Thursday, January 20, 2011

Texas Tidbits; The Ryan Express

Nolan Ryan beats the hell out of Robin Ventura
Any Texan that is a sports fan knows to whom the nickname "The Ryan Express" refers. Folks, we are talking about one of the most amazing athletes of our time. The records he set during his baseball career are beyond reach for probably another 50 years, if not unbreakable. From a skinny kid born in Refugio, Texas to the most dominating pitcher in the history of baseball, Lynn Nolan Ryan, Jr. is in a class of one. Here's a short list of the records Nolan Ryan set during his 27 year Major League career:

  • Most strikeouts, lifetime: 5714
  • Longest service: 27 years
  • Most no-hitters, career: 7
  • Most strikeouts, season: 383 (AL, 1973)
  • Most seasons, 200+ strikeouts: 15
  • Most seasons, 300+ strikeouts: 6
  • Most consecutive strikouts, game: 8
  • Most low-hit (0/1 hit) games, career: 16
  • Most low-hit (0/1 hit) games, season: 3 (1973)
  • Most walks, career: 2795
  • Most seasons leading majors, walks: 8
  • Most strikouts per 9 innings, season: 11.48
  • Most strikouts per 9 innings, career: 9.57 (as of 1990)
  • Fewest hits allowed per 9 innings, season: 5.26 (1972)
  • Fewest hits allowed per 9 innings, career: 6.41 (as of 1990)
  • Oldest to pitch a no-hitter: 44 (5/1/91)
  • Fastest pitch (as listed in the Guiness Book Of World Records): 101.9 MPH
I was lucky enough to have seen Nolan Ryan pitch on several occasions, for both the Houston Astros and the Texas Rangers. When Ryan took the mound, some opposing players who feared his 100mph fast ball, suddenly contracted various ailments like "a tight hamstring" or "food poisining", that would keep them out of the lineup that day. Ryan was fearleass and was to be feared. To watch a Major League Baseball player's knees buckle and his face contort when The Express forsook his bullet-like fast ball to throw a curve ball that literally broke about 18 inches, was a thing beauty.

Nolan Ryan was a fierce competitor. That competitive nature plus a 100mph fastball induced fear into many opposing hitters, often prompting temper tantrums that would challenge any two year old. On one occasion, Robin Ventura of the Chicago White Sox was yet another strike out victim of Ryan's, when all of the sudden, for some inexplicable reason, Ventura charged the mound to confront The Express. Ventura was about 25 or so and Nolan was in his mid-forties, if I recall correctly.  Bad. Move. Robin. The Old Man kicked his ass. Instant baseball classic and the stuff of which legends are made. Not that Nolan Ryan needed any help in the legend department.

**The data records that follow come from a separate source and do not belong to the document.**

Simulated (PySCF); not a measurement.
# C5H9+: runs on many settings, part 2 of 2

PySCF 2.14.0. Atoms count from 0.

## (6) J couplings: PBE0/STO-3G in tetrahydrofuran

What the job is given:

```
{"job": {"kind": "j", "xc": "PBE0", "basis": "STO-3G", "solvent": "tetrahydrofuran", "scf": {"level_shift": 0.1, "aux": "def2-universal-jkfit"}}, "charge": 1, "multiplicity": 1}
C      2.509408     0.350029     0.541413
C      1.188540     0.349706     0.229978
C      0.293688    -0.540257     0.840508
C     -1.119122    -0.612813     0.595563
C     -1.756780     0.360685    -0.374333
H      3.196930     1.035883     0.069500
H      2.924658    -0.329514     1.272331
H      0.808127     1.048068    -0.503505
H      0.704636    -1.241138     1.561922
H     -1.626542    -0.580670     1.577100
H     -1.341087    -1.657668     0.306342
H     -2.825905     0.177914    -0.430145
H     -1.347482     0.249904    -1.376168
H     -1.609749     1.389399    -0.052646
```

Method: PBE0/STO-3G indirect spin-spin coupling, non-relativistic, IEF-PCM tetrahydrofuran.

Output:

Before you move on, take another look at the records that Nolan Ryan holds. The numbers are simply astounding. Ryan retired long ago, and is now President/Owner of the Texas Rangers, but left behind the kind of legacy that only extraordinary athletes can. And believe you me, Nolan Ryan was an athlete that comes along once in a lifetime, maybe two lifetimes. Lynn Nolan Ryan, Jr. Baseball Hall of Famer, Texan, Legend.


  1. A great read, Toby, about a great Texas legend. Ann and I are avid Ranger fans. We are fortunate enough to be able to see 99% of their games on television, and we rarely miss any of them. And we can't wait to see them begin the new season in April, now that Nolan Ryan is now the official new owner.


  2. Thanks, Bob! I am a big Rangers fan as well. I saw the third game they ever played here when they left Washington,DC for Texas. Old Arlington Stadium was called Turnpike Stadium before the Rangers moved here. I went to dozens of games when the Dallas-Fort Worth Spurs were the Double A affiliate of the Baltimore Orioles and played at Turnpike Stadium.

  3. I remember seeing that fight from the image on a replay. What was Ventura thinking about?

    When I was stationed in the Philippines in the mid 70's, one of my cousins sent me a photo from a newspaper clipping of Nolan throwing the pitch as an Angel setting the strikeout record for a season.
    I had told them I could have anything carved in wood, just send a photo. So I went to the woodcarver that I did business with, he was a true artisan. I showed him the photo and he looked at it from every angle and smiled, he wanted to do it. We discussed what size it should be, and after making the "I caught one this big" hand gestures, we settled on a fairly tall carving, which he said it needed to be so he could get the scale and capture the motion.
    He sent word to my office that it was ready, so I stopped by to pick it up. I was so blown away by it, that I almost kept it. It was a perfect representation of the photo, right down to the shadow effect on his face and neck from Nolan's ballcap.
    It was with immense pride that I mailed it to my cuz in Baton Rouge, and to this day he keeps it oiled and clean, perched on a shelf in the living room of his 7,200sq.ft. abode.

    As for the Rangers, I just can't get into them, but I wish them well.
    It goes back to my childhood. When I was a kid, the biggest insult you could hurl on the playground was to tell some one they played like a Washington Senator. The Senators were the epitome of bumbling, bungling, buffoonery. I was in the RPI when I heard they had been moved to Arlington and renamed, and must admit I felt embarrassment. They couldn't fool me.
    I was a devoted Colt45/Astros fan, as they were the original Texas MLB team and still are.

  4. n2l...i am an Astros fan as well. I used to listen to them on radio at night when I was a little boy. I an AM transistor radio that I turned down real low and put it under my pillow at night. If I had to choose between the Astros and the Rangers, I gotta go with Houston.

  5. Those years with the Killer Bees were the best, though they had some good teams in the 80's.
    I wonder about the fast ball speed record, though. They must have never clocked J.R. Richards in his prime, he was scary fast and I believe well above the mark set by Nolan.
    I used to do the same thing with my AM radio, slip it under my pillow and listen to Wolf Man Jack broadcasting out of a rogue station in Mexico, putting out a couple of gazillion watts.
    The Astros had an interesting year last year. Started off awful, then after the All-Star break and the last of the World Series players was traded away(Berkman/Oswalt) they had the second best winning record in the second half of the season in all of MLB.
    Sure hope they have a good season this year.
    I'm still coming down from football season and can't wait for Sep.